1. Macroscopic Modeling of Surface Charging under Lunar Plasma Conditions with Implications to Dust Charging and Transport Progress at MST has been put towards modeling the macroscopic lunar surface charging as one of the main drivers of dust grain charging and transport which motivated the PSI experiment of Flanagan and Goree (2006). These simulations were performed with the MST-developed fully kinetic parallel immersed finite element particle-in-cell (PIFE-PIC) code which can resolve the uneven lunar surface terrain as well as landers and habitats on the surface of the Moon. Research for this task has been underway since October 2021 (concurrent with the NSTGRO project at MST). Particularly, this research considered the plasma charging near the lunar surface for future exploration missions, specifically, near lunar craters at the terminator region which are target destinations for planned Artemis missions. Under ambient solar wind and photoemission plasma conditions, the rugged surface terrain could generate localized plasma wakes and shadow regions which can lead to strong differential charging of the surface. Such localized plasma flow field together with the charged lunar surface provides an electric field leading to lofting and levitation of charged dust grains. In our study, the plasma species were chosen to include the ambient electrons and ions as well as photoelectron parameters at the lunar surface in the magnetosheath dayside environment (for which strong differential surface charging is expected). The environment’s parameters were retrieved from NASA’s Cross-Program Design Specification for Natural Environments (DSNE) document. The plasma conditions listed in the DSNE document include the mean, the 95% range, the 99.7% range, and the maximum range of the observed environments derived from the THEMIS-ARTEMIS data in the years 2012 through 2018. This study included the mean plasma conditions in the magnetosheath dayside environment, as well as the 99.7% range of the observed plasma conditions, which we will refer to as the “99.7%” plasma condition, in the magnetosheath dayside environment. This work has been accepted in February 2022 by the AIAA Journal of Space and Rockets (February 2023).
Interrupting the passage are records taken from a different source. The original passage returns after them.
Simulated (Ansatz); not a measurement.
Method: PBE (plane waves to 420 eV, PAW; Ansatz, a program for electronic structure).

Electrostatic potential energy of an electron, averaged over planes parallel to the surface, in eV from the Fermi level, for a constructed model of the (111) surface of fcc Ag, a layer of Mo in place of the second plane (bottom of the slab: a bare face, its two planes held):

2. Microscopic Modeling of Irregularly Shaped Dust Grain Charging The team at MST also studied electrostatic interactions in dusty plasmas, particularly, charging of dust particulates in the collisionless regimes as the PSI experiment of Flanagan and Goree (2006). Considering the size of dust grains (order of microns) vs. the size of the glass sphere (order of cm) used in the PSI experiment, the microscopic dust grain charging in the PSI experiment can be modeled as the configurations of dust grains near a “flat” surface, which were simulated using the PIFE-PIC code suite. A unique feature of our study is that both the permittivity and irregular shape of dust grains were explicitly resolved in PIFE-PIC. In this study, “irregular” shapes were achieved through patching of spheres. Multiple dust grain configurations were compared to see how dust grains are charged in stationary and drifting plasma environments. These included: single dust grain in a stationary plasma, multiple dust grains in a stationary plasma, multiple irregularly shaped dust grains in a stationary plasma, single/multiple dust grains in a drifting plasma, and single/multiple dust grains in a drifting plasma near a surface. Findings of this work has been presented at AIAA SciTech Forum 2023 as paper AIAA 2023-2616. These efforts made the PIFE-PIC code suite ready to model the Flanagan and Goree PSI experiment (2006) which is the focus of the ongoing effort.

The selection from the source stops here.